Questions Raised About Haqqani Network Ties with Pakistan
The villain responsible for the raft of violence against US targets in Kabul has been identified – and the finger points directly to a shadowy insurgent group and, by extension, to Pakistan’s intelligence agency.
Radio Free Europe: The verdict came from US Joint Chief of Staff Admiral Michael Mullen, who on September 23 told US lawmakers that the Haqqani network “acts as a veritable arm of Pakistan’s ISI [Inter-Services Intelligence] agency.”

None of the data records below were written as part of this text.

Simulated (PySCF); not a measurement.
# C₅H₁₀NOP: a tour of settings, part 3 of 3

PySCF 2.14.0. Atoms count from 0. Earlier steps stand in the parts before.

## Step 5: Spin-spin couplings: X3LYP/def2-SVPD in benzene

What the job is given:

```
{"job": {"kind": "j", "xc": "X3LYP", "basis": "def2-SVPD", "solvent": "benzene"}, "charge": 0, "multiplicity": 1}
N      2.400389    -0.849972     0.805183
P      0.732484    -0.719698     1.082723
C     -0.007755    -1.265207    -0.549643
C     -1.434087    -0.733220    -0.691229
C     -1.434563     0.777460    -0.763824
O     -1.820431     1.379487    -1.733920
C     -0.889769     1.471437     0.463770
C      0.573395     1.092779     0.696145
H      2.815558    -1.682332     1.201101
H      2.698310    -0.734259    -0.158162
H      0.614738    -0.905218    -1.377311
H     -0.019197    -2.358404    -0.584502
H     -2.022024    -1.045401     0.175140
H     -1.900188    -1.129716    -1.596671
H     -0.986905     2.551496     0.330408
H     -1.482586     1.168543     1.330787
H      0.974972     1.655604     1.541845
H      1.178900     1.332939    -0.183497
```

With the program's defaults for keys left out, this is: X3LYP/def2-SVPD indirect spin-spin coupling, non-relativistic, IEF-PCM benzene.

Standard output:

In recent days, Mullen and other senior officials have accused Islamabad of harboring the group on Pakistani soil and even facilitating some of its most daring attacks against US military and diplomatic missions in Afghanistan. The accusations prompted a harsh response on September 23 from Pakistani Foreign Minister Hina Rabbani Khar, who demanded proof and warned the United States that it risks losing an ally if it continues to accuse Islamabad of supporting extremists.
All of which leads to the question of what the network – named after Afghan military commander Jalaluddin Haqqani, a patriarchal ethnic Pashtun cleric who mentored Osama bin Laden – looks like today.
The titular head of the network, who made his name fighting some of the fiercest battles of the Afghan-Soviet war, is not the strongman he once was. The 60-something Jalaluddin Haqqani is now reportedly bed-ridden and the torch has passed to his son Sirajuddin. “Khalifa,” as the younger Haqqani is commonly known, now claims to be leading 15,000 fighters against 300,000 NATO and Afghan forces.
The network, which originated in Afghanistan, is now believed to be headquartered in Pakistan’s North Waziristan tribal district across the border from Haqqani home territory in southeastern Afghanistan. The Haqqani family figures prominently among the Zadrans – a large Pashtun tribe spread out around the southeastern provinces of Paktika, Paktia, and Khost.
Sirajuddin Haqqani and other leaders of the group express allegiance to the Taliban leader Mullah Mohammad Omar. But many – including Taliban commanders, Afghan, and NATO officials – consider them a distinct fighting force that serves as a lynchpin for a loose alliance among Pakistani, Afghan, Central Asian, and Arab Al-Qaeda cadres and allies.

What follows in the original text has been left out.